There's something about tweaking the rules of sports leagues that really appeals to me. It's probably because I'm a control freak, but there could be other factors.
No one seems all that happy about the NBA's lottery process. If I understand correctly, it used to be evenly weighted amongst non-playoff teams, which would reduce the incentive for tanking at the end of the season. Under that system, some didn't feel the worst teams were getting enough help. Fair enough. Now there's a weighted lottery, but some teams clearly play to
lose "improve their draft position" at the end of the season. The system opens itself up to conspiracy theories, and it doesn't seem to be all that fair to fans of some of the most terrible teams in the league. Is there a better way?

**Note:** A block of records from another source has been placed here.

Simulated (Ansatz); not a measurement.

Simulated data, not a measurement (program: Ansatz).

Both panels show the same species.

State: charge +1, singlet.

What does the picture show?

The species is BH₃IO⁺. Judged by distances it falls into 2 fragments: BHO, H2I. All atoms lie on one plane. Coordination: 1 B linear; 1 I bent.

I'm not really sure that there's an absolute better way, but I like exploring alternatives.
I came up with more complicated options below, but I realized that there is a seemingly easy solution to this problem. Whether it is fair or not, I'm not sure. The easiest part is teams 15-30. Whatever the system is now, no one seems to have an issue with how those teams are ranked. (I think it's just be regular season record?)
Next, look at the teams who missed the playoffs after making the playoffs in 2010: Charlotte, Cleveland, Milwaukee, Phoenix, Utah. Order by 2010 season record.
#14 - Cleveland
#13 - Phoenix
#12 - Utah
#11 - Milwaukee
#10 - Charlotte
Next, teams which have missed the last two post-seasons, ordered by 2009 season record.
#9 - Houston
#8 - Detroit
Next, teams which have missed the last three post-seasons, ordered by 2008 season record.
#7 - Washington
#6 - Toronto
Next, teams which have missed the last four post-seasons, ordered by 2007 season record.
#5 - Golden State
#4 - New Jersey
Next, teams which have missed the last five post-seasons, ordered by 2006 season record.
#3 - LA Clippers
#2 - Sacramento
And that leaves:
#1 - Wolves (missed 7 straight post-seasons)
I like this idea an awful lot right now. The whole idea is to help fans of crappy teams, so that they can have at least a .500 team and a shot in the playoffs, maybe something better. The only time winning percentage matters is in years when you make the playoffs, in which case you're not really going to tank at the end of the season. (Or are you?) Missing the playoffs by a lot or a little doesn't make a difference, so teams should always feel plenty motivated to win.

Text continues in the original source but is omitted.